London’s Fashion and Textile Museum is adorned with bright and beautiful fabrics that look as relevant today as they did when they were designed more than six decades ago.
Around 30 of Josef Frank’s textile patterns hang in the ground-floor gallery, allowing visitors to appreciate the Austrian’s extraordinary creativity and technical prowess. The dream-like scenes of bold, multicoloured flora and fauna are expertly executed in complicated repeat patterns.
Dixieland, by Josef Frank, for Svenskt Tenn
Frank – who was born in Austria in 1885 and worked in Sweden, then in New York – wore as many hats as he had addresses. He started out as an architect, and that is still what he is best known for in Austria. But with his move to Stockholm in 1933, his colourful take on modernism took off in the form of prints, glassware, metalwork and interior design. His energy found an outlet through his collaboration with the Swedish retailer Svenskt Tenn, where as chief designer he created 160 prints as well as furniture and tableware.
Dennis Nothdruft, curator at the Fashion and Textile Museum, admits that initially, ‘there may have been some skepticism’, in straightlaced 1930s Sweden, concerning the outlandish vibrancy of Frank’s imagery, ‘but it helped shape Swedish design’.
Italian Dinner, by Josef Frank, for Svenskt Tenn
A key part of ‘Josef Frank: Patterns-Furniture-Painting’ are his ‘classics’ including those influenced by his time in the US, Dixieland and Manhattan. ‘Tulips’ is ubiquitous in Sweden, while Nothdruft’s favourite is ‘Italian Dinner’ (above) – a large-scale depiction of sumptuous foodstuffs.

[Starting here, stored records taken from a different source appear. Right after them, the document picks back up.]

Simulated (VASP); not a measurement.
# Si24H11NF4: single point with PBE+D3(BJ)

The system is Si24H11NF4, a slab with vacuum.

For his interiors projects, like the famous house in the grounds of Stockholm’s Millesgården that he designed with Estrid Ericson, Frank believed in white walls and coloured fabrics. A room set on the museum’s ground floor displays his belief that you should mix eight different patterns to create a calm, peaceful environment.
The designs of Frank, who died in 1967, are being kept alive and available by Svenskt Tenn. Meanwhile his influence continues to be felt in two other Nordic design powerhouses, Marimekko and IKEA.